José Rizal was ten years old. What he watched happen to his mother in that year did not leave him. It showed up in his novels, his essays, his letters, and in the particular fury that runs beneath even his most measured arguments about colonial rule.
It was his first lesson in how the system worked — and the lesson was personal enough to last a lifetime.
The Accusation
The dispute that produced the arrest was, at its origin, domestic and small. Teodora’s half-brother José Alberto had a troubled marriage, and when he sought her help in navigating a reconciliation, his wife turned on the intermediary instead of the husband. She accused Teodora of trying to poison her — a charge with no evidence, no witnesses, and no plausible motive.

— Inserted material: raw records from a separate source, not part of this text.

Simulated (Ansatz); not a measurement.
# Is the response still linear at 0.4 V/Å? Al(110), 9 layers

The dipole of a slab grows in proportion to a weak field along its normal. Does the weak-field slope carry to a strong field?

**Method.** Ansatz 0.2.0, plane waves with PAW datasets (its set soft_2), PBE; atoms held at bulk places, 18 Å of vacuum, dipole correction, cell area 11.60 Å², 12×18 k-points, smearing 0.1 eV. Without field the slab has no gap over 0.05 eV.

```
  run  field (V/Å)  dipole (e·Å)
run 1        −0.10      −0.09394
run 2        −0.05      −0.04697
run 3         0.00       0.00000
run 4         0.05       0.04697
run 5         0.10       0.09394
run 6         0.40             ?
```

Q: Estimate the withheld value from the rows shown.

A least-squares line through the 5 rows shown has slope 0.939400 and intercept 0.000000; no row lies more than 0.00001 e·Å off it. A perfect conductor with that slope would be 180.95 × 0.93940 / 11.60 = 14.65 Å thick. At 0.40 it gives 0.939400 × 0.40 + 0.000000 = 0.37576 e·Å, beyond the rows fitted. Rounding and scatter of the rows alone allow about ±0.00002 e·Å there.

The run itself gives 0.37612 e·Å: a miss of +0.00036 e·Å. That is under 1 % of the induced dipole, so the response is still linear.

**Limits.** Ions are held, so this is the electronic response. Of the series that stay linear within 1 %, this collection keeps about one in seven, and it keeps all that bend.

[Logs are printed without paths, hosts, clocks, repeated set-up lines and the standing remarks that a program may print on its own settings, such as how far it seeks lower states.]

What the charge did have was the right shape for colonial exploitation. The Mercado-Alonso family was educated, prosperous by local standards, and independent-minded — exactly the kind of family that friar-dominated colonial authority found threatening. The local officials moved quickly. They arrested Teodora not quietly but publicly, and they made her walk the distance to Santa Cruz rather than ride, in a deliberate act of humiliation designed to break her and send a message to everyone who knew her.
She walked the forty kilometers without breaking.
What a Ten-Year-Old Understood
Rizal wrote about this years later, and what strikes the reader of those accounts is how precisely he understood what had happened — not just to his mother but through her. He had watched a woman of intelligence and dignity, who had taught him to read before he entered any school, who had shaped his understanding of learning and virtue, be subjected to an arrest calculated to strip her of those things publicly.
He understood that the arrest was not really about the poisoning charge. It was about making the family smaller, more afraid, less likely to use its education and standing to resist. He understood that the colonial justice system was not interested in truth — it was interested in maintaining the conditions under which colonial authority continued to function without challenge.
This understanding did not come to him abstractly. It came to him through the specific image of his mother walking a road she should not have been on, for a crime she did not commit.
Two and a Half Years
The imprisonment lasted approximately two and a half years. During that time, Francisco Mercado exhausted himself in legal petitions, traveling long distances to appeal to authorities who had little incentive to acknowledge the injustice they were perpetuating. The family spent money they could not easily replace. The children grew up in a household missing its center.
Teodora herself endured the prison with the same composure she had shown on the road to Santa Cruz. She did not collapse. She continued, in whatever ways were available to her, to be herself — a woman whose sense of who she was did not depend on the colonial government’s recognition of her innocence.
Her release, when it finally came, was the result of the legal charges simply failing to hold — not of the colonial system acknowledging what it had done. The system was not capable of that. It moved on to the next case.
What He Did With It
The imprisonment of Teodora Alonso appears, transformed, in nearly everything Rizal later wrote. The most direct echo is Sisa in Noli Me Tangere — a mother who loses her sons to the same indifferent colonial machinery, who searches for them through a system that has no mechanism for acknowledging her loss, who is driven to the edge of sanity not by any personal failing but by the simple application of colonial power to an ordinary family. Sisa does not go mad because she is weak. She goes mad because the world she lives in has no place for her grief.
That is precisely what the colonial system tried to do to Teodora — to make her grief illegible, her innocence irrelevant, her dignity a thing that could be stripped by a walk of forty kilometers under armed guard. It did not succeed with her. But Rizal never forgot what it had tried.
The novels are, among many other things, a long reckoning with what it means to live inside a system that treats people the way colonial authority treated his mother. He wrote about cruelty not as a researcher observing a phenomenon from a distance but as someone who had watched it happen in his own house, to a woman he loved, when he was ten years old.
What Teodora Left Behind
She outlived the imprisonment and, eventually, outlived most of what the colonial system had intended. She continued teaching her children. She watched Rizal become the most consequential writer in Philippine history. She was present at his execution in 1896 — she came despite having difficulty walking, because she was his mother and she was not going to let him die without her there. He held her hands and told her he was ready.
She had taught him that. Not the readiness for death specifically, but the readiness to stand in something without breaking — to walk a road that should not have to be walked and arrive at the other end still yourself.
The chains were his mother’s. The lesson was his.